ISLAMABAD -  Jamaat-ud-Dawa chief Hafiz Mohammed Saeed’s release has instigated a new phase of confrontation for Pakistan with the United States and India.

Both India and the US raised fingers at Pakistan for freeing an alleged “global terrorist”.

Soon as Saeed was released India said the move was “an attempt by Pakistani system to mainstream proscribed terrorists.” India’s external affairs ministry said: “It is evident that Pakistan has not changed its policy of shielding and supporting non-state actors and its true face is for all to see.”

On Friday, State Department spokesperson Heather Nauert said the US was “deeply concerned that Lashkar-e-Tayyiba leader Hafiz Seed has been released from house arrest in Pakistan.”

In a statement released here by the US embassy, she said: “LeT is a designated Foreign Terrorist Organization responsible for the death of hundreds of innocent civilians in terrorist attacks, including a number of American citizens. The Pakistani government should make sure that he is arrested and charged for his crimes.”

In May 2008, Nauert said, the United States Department of the Treasury designated Saeed as a Specially Designated Global Terrorist under Executive Order 13224. 

“Saeed was also individually designated by the United Nations under UNSCR 1267 in December 2008 following the November 2008 Mumbai attack in which six American citizens were killed. [The] LeT and several of its front organizations, leaders, and operatives remain under both State Department and Treasury Department sanctions. Since 2012, the United States has offered a $10 million reward for information that brings Saeed to justice.”
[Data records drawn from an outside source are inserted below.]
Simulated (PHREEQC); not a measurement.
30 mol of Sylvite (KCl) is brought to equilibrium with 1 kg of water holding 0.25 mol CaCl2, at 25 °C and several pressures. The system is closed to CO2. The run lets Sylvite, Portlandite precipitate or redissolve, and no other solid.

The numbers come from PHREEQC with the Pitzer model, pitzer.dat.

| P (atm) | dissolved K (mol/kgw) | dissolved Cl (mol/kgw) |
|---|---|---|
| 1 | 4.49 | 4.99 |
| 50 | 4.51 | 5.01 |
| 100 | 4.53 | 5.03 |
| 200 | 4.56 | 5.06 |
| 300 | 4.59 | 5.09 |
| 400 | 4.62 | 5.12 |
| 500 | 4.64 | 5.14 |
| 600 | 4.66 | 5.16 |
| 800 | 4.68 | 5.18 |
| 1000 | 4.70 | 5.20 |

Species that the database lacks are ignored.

Pakistan’s relationship with the US and India has been confrontational over the months and Saeed’s release is bound to worsen the ties.

Pakistan’s immediate reply to both the countries was that there was no evidence against Saeed to continue his house arrest.

Senior officials at the foreign ministry told The Nation that Pakistan was in contact with Washington and New Delhi over the issue.

“We have told them a court had ordered his release after a lengthy procedure. There was no evidence against him to continue his detention. Even India did not provide actionable evidence,” said one official, citing diplomatic communications with the US and India. Another official at the ministry said that New Delhi’s claim that Saeed orchestrated terror attacks in India were “mere verbal allegations”.

“We have been asking India to provide evidence against Hafiz Saeed or anyone else. We can’t act on allegations,” he added.

Hafiz Saeed, accused by India of masterminding the 2008 assault in Mumbai in which 166 people were killed, was released on Friday under an order by the Lahore High Court.  The JuD chief had been under house arrest since January.

The JuD chief has repeatedly denied involvement in the Mumbai attacks saying he only ran a charity to help the people in need. The US and India allege JuD is a front for the LeT.

Earlier, a top American counter-terrorism expert urged the Donald Trump administration to “rescind” the major non-Nato ally status given to Pakistan after Hafiz Saeed’s release. “Nine years after 26/11, its mastermind still eludes justice. It is time to rescind Pakistan’s status as a major non-NATO ally,” Bruce Riedel, a top US expert on security, South Asia and counter-terrorism said.

This week, Foreign Office spokesperson Dr Mohammed Faisal said the conditionality related to action against the Haqqani network for reimbursement of $700 million to Pakistan under the Coalition Support Fund (CSF) was “not new”.

He said the US Congress recently passed the National Defence Authorisation Bill for fiscal year 2018, which included provisions for reimbursement of $700 million to Pakistan under the CSF.

“The conditionality with regard to the Haqqani network is not new and was also part of previous authorisations. Efforts to stretch this conditionality by adding other organisations did not succeed,” Faisal said.  Analysts Jehangir Ashraf Qazi said Hafiz Saeed’s release might have been ordered by the court but it would give the US and India an opportunity to criticise Islamabad’s anti-terror policy.

Qazi said the rise of the extremists and the prolonged sit-in of clerics in Islamabad had also exposed the government’s authority to deal with the rebels.

“Not only the US and India, but China will also see his release as alarming. China has been fighting militants in one of its provinces and has also complained to Pakistan about the infiltration,” he explained.

Qazi said at a time when the US was linking aid to Pakistan’s performance in the war on terror, the release of the JuD chief would not be helpful.

International affairs expert Dr Pervez Iqbal Cheema said India itself was nurturing the terrorists and blaming Pakistan for sheltering militants. He said even before Hafiz Saeed’s release, the US had been demanding of Pakistan to “do more” in the anti-terror war.

Cheema said India should provide evidence against the Pakistanis whom it accuses of promoting terrorism. “We cannot hang people on India’s demand. We have a system,” he maintained.